For the average hobbyist equipment calibration is not something that would be of any great importance. However, if you do commercial electronics it is usually a requirement that you have your test equipment professionally calibrated. This usually means your multimeter and other test and measurement equipment needs to be sent to a calibration facility on a regular basis. Usually once a year, give or take.

Different types of projects will demand different levels of calibration. However, this is an interesting topic. In my work experience I have often seen requirements that calibrated equipment be used for testing devices. However, tolerance is not always given in these requirements. A person could use a meter calibrated to within 50% and (I suppose) would meet the requirement, even though 50% is a laughable tolerance.
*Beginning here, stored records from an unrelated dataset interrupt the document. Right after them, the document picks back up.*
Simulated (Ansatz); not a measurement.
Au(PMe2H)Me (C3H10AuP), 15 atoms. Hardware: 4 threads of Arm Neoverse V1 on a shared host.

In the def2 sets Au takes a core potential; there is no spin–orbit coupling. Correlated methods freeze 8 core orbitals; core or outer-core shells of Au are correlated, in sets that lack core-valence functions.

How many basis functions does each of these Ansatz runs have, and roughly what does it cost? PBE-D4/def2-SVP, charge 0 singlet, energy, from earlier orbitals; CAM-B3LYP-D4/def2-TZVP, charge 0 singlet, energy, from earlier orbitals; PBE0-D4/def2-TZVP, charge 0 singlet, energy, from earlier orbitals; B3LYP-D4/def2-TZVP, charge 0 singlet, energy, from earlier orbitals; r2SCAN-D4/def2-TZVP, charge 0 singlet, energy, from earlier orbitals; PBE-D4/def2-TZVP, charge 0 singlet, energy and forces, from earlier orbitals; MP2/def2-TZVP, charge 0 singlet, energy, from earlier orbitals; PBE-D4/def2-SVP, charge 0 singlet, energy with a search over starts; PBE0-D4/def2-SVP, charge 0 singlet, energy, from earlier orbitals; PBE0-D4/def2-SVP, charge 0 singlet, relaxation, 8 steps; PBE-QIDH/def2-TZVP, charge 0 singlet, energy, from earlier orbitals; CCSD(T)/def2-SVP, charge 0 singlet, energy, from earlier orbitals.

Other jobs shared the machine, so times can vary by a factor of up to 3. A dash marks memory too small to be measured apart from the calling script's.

Costs will vary depending on the equipment being calibrated, level of precision, and turnaround time needed. For a simple multimeter (volt-ohm-amp) expect to pay around $50 for a simple calibration.

My usual experience with having calibration done on equipment involves sending a meter to a calibration lab. They usually send it back with a new sticker on it, but don’t make any adjustments. This is because modern meters are remarkably stable. Almost always the meters are still well within tolerance levels when I send them off for calibration, so they do not require any adjustment.

In the end the average ham radio operator, or amateur electronics hobbyist will not likely have a need to spend the money to have their equipment calibrated. However, it is not prohibitively expensive, and there is certainly value in knowing that your test equipment is giving accurate measurements.